It was a historic day in London, with a number of world records being broken.

Ireland's Orla Barry celebrates her third place finish in the women's discus throw F57/58 at the Olympic Stadium.
Ireland's Orla Barry celebrates her third place finish in the women's discus throw F57/58 at the Olympic Stadium.

WHAT IS THERE left to say about Team Ireland’s performance?

Orla Barry and Helen Kearney continued the country’s astonishing success on Day Six of the Paralympics.

And these Games, in general, have been pretty extraordinary, with more world records than ever set to be broken.

Read on for more details on what has been another incredible day in London.

What we learned today

  • Natalie du Toit is a Paralympics legend

Natalie du Toit claimed her 12th Paralympic swimming gold at the London 2012 Games as China’s Xu Qing said a lucky shark tattoo had helped him break another world record in the pool.

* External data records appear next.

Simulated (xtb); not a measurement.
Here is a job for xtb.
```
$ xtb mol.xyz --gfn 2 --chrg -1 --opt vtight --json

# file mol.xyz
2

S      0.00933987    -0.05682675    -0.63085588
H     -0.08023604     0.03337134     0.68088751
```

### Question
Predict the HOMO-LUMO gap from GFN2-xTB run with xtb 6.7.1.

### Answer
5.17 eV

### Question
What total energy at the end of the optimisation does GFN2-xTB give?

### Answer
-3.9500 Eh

Du Toit won the women’s 400m S9 freestyle at the Aquatics Centre, the 28-year-old South African taking her 12th career gold in a time of 4:30.18.

She was one of several stars who successfully defended their Beijing 2008 golds on a busy night in the pool, including Xu, Mirjam de Koning-Peper of the Netherlands, Britain’s Heather Frederiksen and Konstantin Lisenkov of Russia.

  • The standard at these Games is higher than ever
The London Paralympics were on course to break an unprecedented number of world records as the Games hit half-way.

The IPC said the athletes at the 2012 edition were on course to break more world records than the 279 achieved in Beijing four years ago.

In the first half of the Games to Tuesday, 137 new world records were set, with a further 81 new Paralympic bests.

Some 197 medals had been won by athletes from 63 countries, in the 228 completed medal events of the 503 at the Games, with China well ahead of Great Britain, Russia and Ukraine at the top of the table.

  • Irish equestrian sport is in rude health

Helen Kearney’s win today represented the icing on the cake in what has been a fine year for the sport, owing to the medals won at the Paralympics coupled with Cian O’Connor’s triumph at the Olympics.

Hats off to all the athletes, trainers and anyone associated with the sport for the hard work they’ve evidently put in in recent months.

  • Oscar Pistorius is a lucky boy

The International Paralympic Committee (IPC) said South African sprint star Pistorius would face no action for his trackside comments about the running blades of Brazil’s Alan Oliveira, who handed him a shock defeat on Sunday.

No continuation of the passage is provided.